Holy Bath Bombs, Batman!!
I took the plunge…literally. The actual real literal use of literally, plunge and OMG was it amazing!
Oh, Lush Intergalactic Bath Bomb, where have you been all my life?
In my post, Cosmos in My Bath, Or Nah, I was debating whether or not to take a nice long blue soak using Lush’s psychedelic bath bomb.
I had questions…
Would popping candy really take me around the Milky Way?
Would peppermint and neon colour swirls send my mood rocketing?
Would there be a layer of smutz on the bottom of my tub?
Would it take an overwhelming amount of elbow grease and everything under my bathroom counter to get it to come clean?
I can’t say that I noticed the popping candy, and I’m pretty sure I stayed firmly grounded on terra firma, but there were actual vibrant lustre vortices swirling around my bath tub. Hypnotizing to say the least and definitely made for a very relaxing experience.
And yes the colors and the scents really do induce mood altering sensations, think 60s spa trip.
Once all of my stress and worries were sucked down the drain, I was left with the softest skin and the tub was left with a shimmery layer of glitter.
I AM SO FREAKIN FABULOUS, I DON’T LEAVE A RING AROUND THE TUB, I LEAVE GLITTER, HONEY!!
And the best part
It all wiped clean with just a few swipes of the sponge. SCORE!!
My verdict: I do declare that I am officially hooked on bath bombs. Can’t wait to try more. And Lush has quite the selection.

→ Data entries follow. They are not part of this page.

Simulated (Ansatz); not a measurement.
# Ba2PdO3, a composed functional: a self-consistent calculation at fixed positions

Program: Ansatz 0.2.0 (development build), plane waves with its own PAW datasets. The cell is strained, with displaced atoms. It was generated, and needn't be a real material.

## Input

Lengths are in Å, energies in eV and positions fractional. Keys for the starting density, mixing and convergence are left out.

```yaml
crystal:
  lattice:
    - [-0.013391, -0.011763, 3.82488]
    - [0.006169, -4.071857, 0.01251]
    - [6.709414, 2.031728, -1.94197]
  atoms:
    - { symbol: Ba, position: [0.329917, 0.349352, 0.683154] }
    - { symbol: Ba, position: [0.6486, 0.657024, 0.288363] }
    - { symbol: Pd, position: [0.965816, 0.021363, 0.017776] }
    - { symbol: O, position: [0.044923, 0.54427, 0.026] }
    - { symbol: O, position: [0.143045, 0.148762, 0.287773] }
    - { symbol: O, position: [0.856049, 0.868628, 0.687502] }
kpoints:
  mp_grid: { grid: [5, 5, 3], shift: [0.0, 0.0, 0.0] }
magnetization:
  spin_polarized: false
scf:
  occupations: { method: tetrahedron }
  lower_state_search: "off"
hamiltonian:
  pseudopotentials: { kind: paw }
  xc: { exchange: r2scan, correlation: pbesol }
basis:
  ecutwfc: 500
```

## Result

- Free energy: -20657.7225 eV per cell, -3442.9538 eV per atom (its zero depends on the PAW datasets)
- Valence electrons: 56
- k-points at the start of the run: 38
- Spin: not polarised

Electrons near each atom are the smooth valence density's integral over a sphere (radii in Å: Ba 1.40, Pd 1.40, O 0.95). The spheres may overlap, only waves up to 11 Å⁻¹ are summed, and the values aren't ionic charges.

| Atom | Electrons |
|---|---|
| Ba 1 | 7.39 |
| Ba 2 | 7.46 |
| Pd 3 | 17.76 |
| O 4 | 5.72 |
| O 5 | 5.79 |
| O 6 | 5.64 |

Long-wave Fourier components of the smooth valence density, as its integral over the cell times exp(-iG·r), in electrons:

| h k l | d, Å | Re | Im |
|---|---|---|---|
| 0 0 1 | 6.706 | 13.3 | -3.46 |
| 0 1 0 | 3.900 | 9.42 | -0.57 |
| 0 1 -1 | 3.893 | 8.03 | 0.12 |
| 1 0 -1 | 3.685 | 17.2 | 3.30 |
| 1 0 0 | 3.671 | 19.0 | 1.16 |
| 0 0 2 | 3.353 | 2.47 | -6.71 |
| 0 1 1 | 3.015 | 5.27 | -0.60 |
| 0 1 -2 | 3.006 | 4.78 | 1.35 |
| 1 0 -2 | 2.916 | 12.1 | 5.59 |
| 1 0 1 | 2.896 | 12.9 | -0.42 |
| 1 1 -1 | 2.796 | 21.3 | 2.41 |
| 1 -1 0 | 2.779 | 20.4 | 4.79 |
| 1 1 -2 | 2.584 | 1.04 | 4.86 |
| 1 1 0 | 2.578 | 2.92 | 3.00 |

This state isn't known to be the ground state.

You got your Yoga Bomb, your Frozen Bomb, your Twilight Bomb, your Big Blue Bomb, and your ***clears throat*** Sex Bomb. Y’all know I’m gonna be trying that last one. I’m just saying.
I honestly don’t know what took me so long to try these fizzy balls of goodness, but now that I have, there is no turning back. I will definitely be adding this little bit of luxury to my beauty routines.
I see a whole lot of fragrant, swirly, yummy baths in my future.